HAWR RAJAB, IRAQ — A man in a dusty track suit elbowed his way through the crowd that had formed as soon as U.S. soldiers pulled up in this war-damaged village on Baghdad's southern outskirts.
The man, who gave his name as Nasir, told the soldiers that he used to earn a living as a wedding singer. But the masked gunmen who took over Hawr Rajab in the name of their austere version of Islam considered such work sacrilegious and burned down his house.
When the Sunni Arab villagers decided to fight back with the help of U.S. forces, Nasir said, he was one of the first to sign up for the $10-a-day paramilitary work. So he was less than pleased when he was informed last month that security had increased to the point that his services as a gun-for-hire were no longer needed.
"I don't want to make trouble," he told the soldiers urgently. "I just want to live my life, and I need work."
For The Record
Los Angeles Times Saturday, March 22, 2008 Home Edition Main News Part A Page 2 National Desk 1 inches; 44 words Type of Material: Correction
Iraqi hired guns: An article in Friday's Section A about Sunni Arab fighters hired as neighborhood guards by the U.S. military said the Iraqi village of Hawr Rajab was in Diyala province. It is in Baghdad province, on the southern outskirts of the capital.
After five years of trial and error, the strategy of recruiting tribesmen to help defend their neighborhoods against Islamic extremists has proved one of the most effective weapons in the U.S. counterinsurgency arsenal.
But restoring a measure of calm to what were some of the most violent places in Iraq has in turn presented the U.S. military with one of its biggest headaches: what to do with the more than 80,000 armed men whose loyalty has been bought with a paycheck that cannot go on forever.
"We don't want to pay people to stand on street corners with guns if they don't need to be there. What we want to do is we want to get them into a transition to more gainful employment," said Army Col. Martin Stanton, who oversees the effort.
After months of U.S. entreaties, Prime Minister Nouri Maliki's Shiite-led government grudgingly agreed in December to hire a portion of the mostly Sunni Arab fighters for the official security forces. But the process of vetting and approving the job candidates is painfully slow -- some say deliberately so -- and less than a third of them are expected to qualify.
U.S. and Iraqi officials are now hammering out details of a plan to revive local economies and create new opportunities for the fighters through vocational training, public works schemes, farm revitalization programs, micro-grants and business start-up loans. The two governments have committed $155 million apiece to the projects.

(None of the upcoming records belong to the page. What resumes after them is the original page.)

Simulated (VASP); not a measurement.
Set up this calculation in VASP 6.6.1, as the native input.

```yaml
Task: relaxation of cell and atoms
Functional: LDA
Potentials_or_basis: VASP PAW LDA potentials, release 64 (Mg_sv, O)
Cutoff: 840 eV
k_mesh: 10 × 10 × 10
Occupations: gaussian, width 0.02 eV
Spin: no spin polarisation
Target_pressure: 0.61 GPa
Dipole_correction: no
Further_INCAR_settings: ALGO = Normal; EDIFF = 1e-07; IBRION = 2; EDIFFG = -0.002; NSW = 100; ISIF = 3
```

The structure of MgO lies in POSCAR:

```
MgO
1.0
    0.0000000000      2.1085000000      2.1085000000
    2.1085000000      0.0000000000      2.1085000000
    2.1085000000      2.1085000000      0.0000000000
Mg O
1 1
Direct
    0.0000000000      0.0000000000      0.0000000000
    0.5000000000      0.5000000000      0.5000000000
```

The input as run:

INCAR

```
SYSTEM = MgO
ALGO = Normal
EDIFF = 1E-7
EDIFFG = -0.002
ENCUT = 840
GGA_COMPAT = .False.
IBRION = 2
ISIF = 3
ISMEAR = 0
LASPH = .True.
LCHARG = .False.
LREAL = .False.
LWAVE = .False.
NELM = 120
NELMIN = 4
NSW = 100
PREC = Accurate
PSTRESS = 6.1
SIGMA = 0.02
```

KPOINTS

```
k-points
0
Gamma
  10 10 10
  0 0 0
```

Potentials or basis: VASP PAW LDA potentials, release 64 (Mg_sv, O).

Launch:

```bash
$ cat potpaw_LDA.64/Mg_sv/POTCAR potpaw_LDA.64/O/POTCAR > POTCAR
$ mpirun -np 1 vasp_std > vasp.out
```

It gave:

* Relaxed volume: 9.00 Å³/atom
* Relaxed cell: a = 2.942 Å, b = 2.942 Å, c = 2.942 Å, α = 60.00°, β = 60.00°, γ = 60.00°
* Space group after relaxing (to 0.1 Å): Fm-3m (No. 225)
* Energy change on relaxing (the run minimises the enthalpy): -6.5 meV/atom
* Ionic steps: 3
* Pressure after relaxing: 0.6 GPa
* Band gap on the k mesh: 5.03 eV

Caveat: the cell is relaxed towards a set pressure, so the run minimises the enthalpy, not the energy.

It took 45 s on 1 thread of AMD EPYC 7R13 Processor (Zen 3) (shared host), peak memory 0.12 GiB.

But these are long-term strategies, and the fighters need jobs now. If not, many openly declare they will have no choice but to work for the insurgency, which has tried to lure some of them back with offers of more money.
Already, cracks are appearing in what one senior official describes as the central plank of the U.S. counterinsurgency strategy. Hundreds of Sunni guards abandoned their posts for weeks last month in the Diyala provincial capital, Baqubah, demanding the replacement of a provincial police chief, a Shiite Muslim they accused of brutality against Sunnis. Errant U.S. airstrikes, which have killed a number of the fighters, prompted a similar walkout in Jurf al Sakhar, south of Baghdad.
Sunni Arab tribesmen first approached the U.S. military in Anbar province in 2006 for help in driving out the Islamic extremists they once backed.
When commanders saw how effective the tribesmen were, they began using the power of the dollar to court allies in other insurgent bastions where residents had grown disenchanted with the militants' ideology and brutality. The U.S. military has signed contracts worth $143 million with the tribesmen, which it now calls Sons of Iraq, to help guard roads, bridges and other key infrastructure.
U.S. commanders say the three-month deals were never intended to be more than stopgap measures in areas where U.S. and Iraqi forces did not have the numbers to provide security. But the fighters argue that they have proved their worth and deserve permanent jobs.
Adding urgency to their demands is a mounting death toll among the guards, as Sunni insurgents take aim at the neighborhood security groups that threaten their networks. Shiite militiamen also have attacked the guards in some areas. But though the Iraqi government will make so-called martyr payments to the families of slain Iraqi soldiers and police officers, there is no such provision for the guards.
A senior guard leader in Baqubah estimated that as many as 450 members, mostly Sunnis, had been killed in Diyala province alone, a key battleground in the fight against the Sunni militant group Al Qaeda in Iraq and its affiliates.
"These people have sacrificed for Diyala," said the leader, who goes by the nickname Abu Talib. "They shouldn't just be dropped."
The village of Hawr Rajab in Diyala in many ways epitomizes the work of the guard program. Four months ago, U.S. soldiers found headless bodies in the largely deserted streets. Now, many residents who had fled in fear are back, and the village bustles with activity.